Citizens United, two years out

In the Washington Post, Boston College lawprof Kent Greenfield clears up some misconceptions:

Citizens United did not hold corporations to be persons, and the court has never said corporations deserve all the constitutional rights of humans. The Fifth Amendment’s right to be free from self-incrimination, for example, does not extend to corporations. … Humans gather themselves in groups, for public and private ends, and sometimes it makes constitutional sense to protect the group as distinct from its constituent humans.

The question in any given case is whether protecting the association, group or, yes, corporation serves to protect the rights of actual people. Read fairly, Citizens United merely says that banning certain kinds of corporate expenditures infringes the constitutional interests of human beings. The court may have gotten the answer wrong, but it asked the right question.

Another reason to protect corporate rights is to guard against the arbitrary and deleterious exercise of government power. If, for example, the Fifth Amendment’s ban on government “takings” did not extend to corporations, the nationalization of entire industries would be constitutionally possible. The Fourth Amendment prohibits the FBI from barging into the offices of Google without a warrant and seizing the Internet history of its users. A freedom of the press that protected only “natural persons” would allow the Pentagon to, say, order the New York Times and CNN to cease reporting civilian deaths in Afghanistan.

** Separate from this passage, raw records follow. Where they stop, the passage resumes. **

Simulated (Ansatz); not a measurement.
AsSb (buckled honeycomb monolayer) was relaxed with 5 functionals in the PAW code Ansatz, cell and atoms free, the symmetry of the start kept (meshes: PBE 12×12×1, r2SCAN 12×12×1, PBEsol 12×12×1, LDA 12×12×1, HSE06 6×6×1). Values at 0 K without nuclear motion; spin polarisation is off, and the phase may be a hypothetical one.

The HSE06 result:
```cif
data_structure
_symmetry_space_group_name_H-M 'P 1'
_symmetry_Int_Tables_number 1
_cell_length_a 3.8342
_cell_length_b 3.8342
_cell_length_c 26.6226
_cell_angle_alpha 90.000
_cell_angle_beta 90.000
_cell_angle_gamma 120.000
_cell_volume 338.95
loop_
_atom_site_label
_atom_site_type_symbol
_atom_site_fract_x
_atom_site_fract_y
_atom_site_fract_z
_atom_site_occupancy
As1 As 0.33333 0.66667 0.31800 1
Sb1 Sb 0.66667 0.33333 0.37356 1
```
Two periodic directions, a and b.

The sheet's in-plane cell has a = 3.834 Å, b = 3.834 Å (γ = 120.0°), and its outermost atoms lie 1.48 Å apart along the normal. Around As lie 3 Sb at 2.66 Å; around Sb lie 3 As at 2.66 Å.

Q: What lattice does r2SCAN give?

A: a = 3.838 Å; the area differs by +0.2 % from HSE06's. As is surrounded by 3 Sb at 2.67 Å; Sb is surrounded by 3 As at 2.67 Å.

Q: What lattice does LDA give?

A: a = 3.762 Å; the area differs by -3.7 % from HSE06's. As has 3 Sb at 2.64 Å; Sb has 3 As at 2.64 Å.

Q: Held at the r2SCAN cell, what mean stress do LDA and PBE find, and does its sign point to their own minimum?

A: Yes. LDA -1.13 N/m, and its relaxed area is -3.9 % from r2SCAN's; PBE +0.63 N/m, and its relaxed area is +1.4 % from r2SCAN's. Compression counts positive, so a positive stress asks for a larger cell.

The actual Citizens United case, as distinct from the later caricature, was over whether the government had a constitutional right to punish private actors for distributing a video critical of a prominent politician (Hillary Clinton) before an election, which helps explain why the ACLU and many other civil libertarians took the pro-free-speech side. More: Caleb Brown at Cato.

One Comment

  • The corporation is a tool. The opposition to Citizens United must argue that the law may determine which tools may or may not be used in the exercise of constitutional rights.